We know we’re in for a different kind of Easter this year.
I think of Jesus’ disciples, though. They journeyed from Bethany to Jerusalem every day, assuming the week would culminate with their traditional Passover celebrations. They’d sing the same songs—from memory and not song sheets. They’d eat the traditional meal with the same symbolic foods—lamb, bitter herbs, sweetened apples, wine, and bread. But they would remember that evening as the most devastating night of their lives.
As Jesus was ushered to his execution by a gang swinging clubs and swords, his closest friends fled. Passover celebrations, for the disciples, were canceled.
When the arresting mob grabbed one of Jesus’ disciples by the collar, he wriggled free of his robe and escaped, naked. In deep humiliation he must have rushed through the grove hiding in the shadows of gnarled tree trunks, shocked that the night had ended like this.
Peter fled with blood from a man’s ear drying on his knife.
The rest of them hid in Jerusalem’s spare rooms and alleys.
The celebration was canceled.
But what they didn’t understand was that God was orchestrating another cancellation.
There were cosmic charges leveled against the disciples. Instead of dying with Jesus in solidarity and loyalty as they had so recently promised, they each panicked. In fear, they reasoned it would be better to live without Jesus than to die with him.
They committed cosmic treason. Denial. Desertion. Self-preservation at the expense of a loved one.
But while we–and the disciples–were making well-reasoned excuses and rationalizing sin, Jesus was crucified in our place.
The sin was ours, but he suffered for it. He accepted my sentence, endured my punishment, hung under my charges, and died in my place. And Christ’s punishment for my sin was acceptable to God.
“He canceled the record of the charges against us and took it away by nailing it to the cross” (Colossians 2:14, NLT).
Jesus said, “It is finished.” God forgave us all our sins.
At the cross, Jesus initiated an unfair trade. In exchange for my record of sin, he held out his own holy, perfect record to me and said, “Here, this is for you. Take it and claim it as your own. It’s a gift.”
God’s gift of grace to us in Christ can’t be canceled or retracted.

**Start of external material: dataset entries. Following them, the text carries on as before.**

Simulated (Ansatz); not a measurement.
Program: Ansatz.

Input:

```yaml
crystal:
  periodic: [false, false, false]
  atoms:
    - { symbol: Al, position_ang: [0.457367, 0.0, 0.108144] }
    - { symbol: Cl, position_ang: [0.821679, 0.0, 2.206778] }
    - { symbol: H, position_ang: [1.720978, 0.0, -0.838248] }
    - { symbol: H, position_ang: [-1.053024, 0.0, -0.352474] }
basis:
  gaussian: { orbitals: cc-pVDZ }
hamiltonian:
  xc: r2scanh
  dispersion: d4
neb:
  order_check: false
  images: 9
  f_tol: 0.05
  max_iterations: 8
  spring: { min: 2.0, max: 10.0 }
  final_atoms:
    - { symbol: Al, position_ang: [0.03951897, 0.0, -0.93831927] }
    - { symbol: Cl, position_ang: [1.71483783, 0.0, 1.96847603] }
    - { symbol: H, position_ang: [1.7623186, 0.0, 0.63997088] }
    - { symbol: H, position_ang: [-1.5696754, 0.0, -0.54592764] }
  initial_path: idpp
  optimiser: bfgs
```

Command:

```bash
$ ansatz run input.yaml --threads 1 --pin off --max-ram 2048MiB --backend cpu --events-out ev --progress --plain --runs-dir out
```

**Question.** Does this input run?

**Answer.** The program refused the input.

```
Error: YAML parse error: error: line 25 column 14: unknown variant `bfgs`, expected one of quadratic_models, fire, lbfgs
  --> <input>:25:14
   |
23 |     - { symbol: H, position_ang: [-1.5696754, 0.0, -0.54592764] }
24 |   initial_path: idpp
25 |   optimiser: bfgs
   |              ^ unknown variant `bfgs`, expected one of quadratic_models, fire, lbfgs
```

Such a permanent gift turns panic into preaching. It clothes naked cowards with clean linen robes. Rebels become sons and daughters. It is the reason we remember Christ’s crucifixion as “Good Friday.”
If your Easter celebrations were canceled, let it be a precious reminder that sin’s power and penalty are canceled too, but God’s gifts of forgiveness and grace continue as planned.